Trump’s Zig-Zagging On Health Care Back To Zig. For Now.

WASHINGTON – If you don’t like what President Donald Trump said about the Republican health care plan Monday afternoon, don’t worry about it.

If recent months are any guide, he’ll have a new take on it soon. Probably really soon. Like maybe even tomorrow.

From the very start of his administration, Trump has veered between demanding that his predecessor’s health care law be repealed at once to claiming near indifference, that he would simply let the Affordable Care Act fail on its own.

“He has no understanding of the issue of health care,” said Rice University presidential historian Douglas Brinkley, adding that Trump is merely trying to position himself so he can blame Senate Republicans if the repeal does not happen. “Whatever he’s doing is just show-biz.”

On Monday, Trump’s stage was the White House. He gathered together several families who he said had been hurt by former President Barack Obama’s signature legislative achievement, and then read a short speech urging GOP lawmakers to act.

“Any senator who votes against starting debate is telling America that you are fine with the Obamacare nightmare, which is what it is,” Trump said, once again on the “act now” tack. “For Senate Republicans, this is their chance to keep their promise. Over and over again, they said repeal and replace, repeal and replace.”

Yet that comes only six days after Trump said with seeming petulance that Democrats were to blame for the legislation’s failure to move in the Senate. “We’re probably in that position where we’ll let Obamacare fail,” he said. “We’re not going to own it. I’m not going to own it. I can tell you the Republicans are not going to own it. We’ll let Obamacare fail and then the Democrats are going to come to us.”

The mixed messages now are a replay of his inconstant approach as House Speaker Paul Ryan worked to get a version of the bill through his chamber in the spring. For weeks, Trump exuded confidence, only to agree to Ryan’s March 24 recommendation to yank the bill from the floor when it became clear he lacked the votes to pass it.

Trump reacted with bitterness then, too. “This is not a Republican health care, this is not anything but a Democrat health care. And they have Obamacare for a little while longer, until it ceases to exist, which it will at some point in the near future. And just remember this is not our bill, this is their bill,” he said that afternoon, adding that he was moving on to tax reform, which he said he wanted to do first all along.

When Ryan modified the House bill enough to assuage some of his most conservative members to support it and was able to squeak it through on a 217-213 vote in early May, Trump was so triumphant that he invited all Republican House members to the White House Rose Garden for a celebration typically reserved for bill signings.

Yet five weeks later, Trump was criticizing that exact bill as “too mean” in a closed-door meeting with Republican senators and urged them to write a version with more money and which was more “generous” and “had heart.”

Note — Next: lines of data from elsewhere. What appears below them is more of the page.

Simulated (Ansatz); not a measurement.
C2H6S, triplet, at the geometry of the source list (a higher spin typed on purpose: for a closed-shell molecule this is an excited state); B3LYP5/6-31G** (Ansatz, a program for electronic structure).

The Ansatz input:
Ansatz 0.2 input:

Trump’s scattershot approach to passing the GOP health care legislation might have been foreseen in his varying views on health care generally during the campaign.

Trump promised both a guarantee of health care for everyone as well as lower health insurance premiums, more choice in doctors and reduced out-of-pocket costs. “You’re going to have such great health care at a tiny fraction of the cost, and it’s going to be so easy,” he said last October.

What’s more, Trump promised this combination of mutually exclusive features in record time. “We will do it, and we will do it quickly,” he said in November.

Conservative writer Ramesh Ponnuru, a senior editor at National Review and a visiting fellow at the American Enterprise Institute, said Trump’s difficulties today stem from his failure to study the issue last year the way primary opponents like Jeb Bush or John Kasich had.

“He can’t, for example, make the case for the bill, or horse-trade its provisions in calls with senators,” Ponnuru said. “President Obama could have done that, and Bush and Kasich could have done that too.”